Blogger Larry Kelley (who often beats the mainstream media to the punch and got this piece out in a hurry) fastened on the negative aspects of the evaluation:
interesting criticism from the two most experienced members of our executive branch -- Chair Alisa Brewer and Jim Wald.

Ms. Brewer gave Mr. Musante "unsatisfactory" a total of nine times (out of possible 44) while Mr. Wald checked it off five times.

Brewer and Wald were in unanimous agreement in response to goal #5, "Relationship With the Select Board"  by giving him "unsatisfactory" to the same five of eight statements. Ouch!
It was in many ways understandable: criticism by nature calls more attention to itself than does expected praise for a job well done and thus might seem more "newsworthy." Of course this is not the whole story: the post dwelled only on the negative and merely cited the categories rather than the actual substance of the evaluation; a reader would have to click through to the actual document. In part, Kelley's emphasis on the ratings grid was intended to create a contrast to a similar, recently completed process for School Superintendent Maria Geryk, who received only one "unsatisfactory" ranking from 13 evaluators. Still, the title "Troubles at the top?" overdramatized the situation.

The reports in the traditional papers by veteran beat reporters Scott Merzbach of the Hampshire Gazette and Diane Lederman of The Republican/Masslive.com were likewise about what we have come to expect.

Both Merzbach's and Lederman's pieces on the whole aptly summarized our work under the respective titles, "Amherst board praises Musante’s fiscal management, criticizes communication" and "Amherst Town Manager John Musante receives favorable review, concerns cited."

Both, rather than just citing the handful of negative rankings, also identified some reasons.

Merzbach:
But both Wald and Brewer criticized Musante in the area of maintaining “a professional and effective relationship” with the elected board.
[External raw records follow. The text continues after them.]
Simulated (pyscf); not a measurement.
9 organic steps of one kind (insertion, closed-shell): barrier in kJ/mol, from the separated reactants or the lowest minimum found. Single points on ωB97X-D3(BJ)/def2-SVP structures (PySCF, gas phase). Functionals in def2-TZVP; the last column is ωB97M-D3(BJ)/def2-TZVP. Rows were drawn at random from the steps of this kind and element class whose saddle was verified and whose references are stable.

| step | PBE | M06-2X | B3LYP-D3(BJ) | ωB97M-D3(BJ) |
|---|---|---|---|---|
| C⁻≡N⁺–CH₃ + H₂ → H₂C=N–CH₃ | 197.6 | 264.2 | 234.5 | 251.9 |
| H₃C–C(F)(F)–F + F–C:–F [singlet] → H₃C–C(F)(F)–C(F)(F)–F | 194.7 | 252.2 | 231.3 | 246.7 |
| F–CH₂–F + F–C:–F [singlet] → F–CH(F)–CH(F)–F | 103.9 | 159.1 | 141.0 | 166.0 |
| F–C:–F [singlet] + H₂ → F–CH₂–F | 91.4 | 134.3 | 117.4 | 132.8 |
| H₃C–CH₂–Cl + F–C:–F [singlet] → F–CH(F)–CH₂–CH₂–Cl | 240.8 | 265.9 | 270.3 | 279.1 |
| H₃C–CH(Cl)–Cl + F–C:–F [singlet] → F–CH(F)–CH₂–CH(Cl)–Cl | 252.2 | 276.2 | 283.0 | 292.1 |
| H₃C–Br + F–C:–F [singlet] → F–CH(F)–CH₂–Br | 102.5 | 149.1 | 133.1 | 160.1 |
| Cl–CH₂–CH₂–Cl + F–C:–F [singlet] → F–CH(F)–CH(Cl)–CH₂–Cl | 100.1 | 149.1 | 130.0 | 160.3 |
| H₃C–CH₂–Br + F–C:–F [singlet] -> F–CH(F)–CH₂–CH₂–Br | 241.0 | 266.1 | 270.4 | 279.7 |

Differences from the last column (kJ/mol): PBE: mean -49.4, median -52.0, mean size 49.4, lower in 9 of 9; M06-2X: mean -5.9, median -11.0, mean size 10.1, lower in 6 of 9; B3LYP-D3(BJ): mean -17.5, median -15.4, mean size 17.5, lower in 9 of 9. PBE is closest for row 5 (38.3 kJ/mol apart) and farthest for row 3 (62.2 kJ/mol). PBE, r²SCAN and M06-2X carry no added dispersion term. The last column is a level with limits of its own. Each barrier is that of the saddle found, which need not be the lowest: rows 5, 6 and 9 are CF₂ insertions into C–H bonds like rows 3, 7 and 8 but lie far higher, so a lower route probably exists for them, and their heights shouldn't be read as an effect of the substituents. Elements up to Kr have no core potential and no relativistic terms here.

They both cited Musante’s comments on election night, during an interview broadcast on Amherst Media, that the proposed solar project on the former landfill was dead, which caught board members by surprise.

They also didn’t like that details about a settlement with former high school math teacher Carolyn Gardner, who filed a Massachusetts Commission Against Discrimination lawsuit, were revealed in the Gazette before any executive session was held.

“The potential settlement figure in the Gardner MCAD complaint was never discussed with the Select Board. The Select Board was shocked to find out a settlement had been reached by reading about it in the newspaper,” Brewer wrote.
By contrast, some other topics and quotations seemed almost chosen at random or at least taken out of context. Just one example: Andy Steinberg's affirmation of the value of diversity of opinion on Town boards was unexceptionable but by itself unintelligible to someone not reading the entire evaluation.

Lederman simply devoted the bulk of her piece to raw quotations from the evaluation, connected by brief explanatory passages. However, the quotations at least provided the rationale for the negative assessments of the aforementioned cases:
"It seems clear that you have no intention of withholding information from the Select Board, but rather that it simply does not occur to you to share it," according to the memo.
 "We can't provide input on either straightforward or complex policy and practice initiatives and changes before they are implemented if we don't know they exist.
"Finding out about them in the newspaper or other media is simply unacceptable. Most egregiously, we did not hear about the end of the old landfill lawsuit, the end of the solar farm project, nor the resolution of the town-schools MCAD complaint, from you.
"While this "saved" us having to hold Executive Sessions, it significantly damaged our credibility in the community.
"We also cannot effectively represent our community's values when we are presented with and expected to act on issues immediately without having had any opportunity for thoughtful deliberation in an open meeting or other potential for public [input]."
No single piece thus quite captured the full nature of the evaluation with the precision and thoroughness that one might have hoped for. Still, each offered something and, taken together, the three would enable a reader to grasp the nature of our criticism.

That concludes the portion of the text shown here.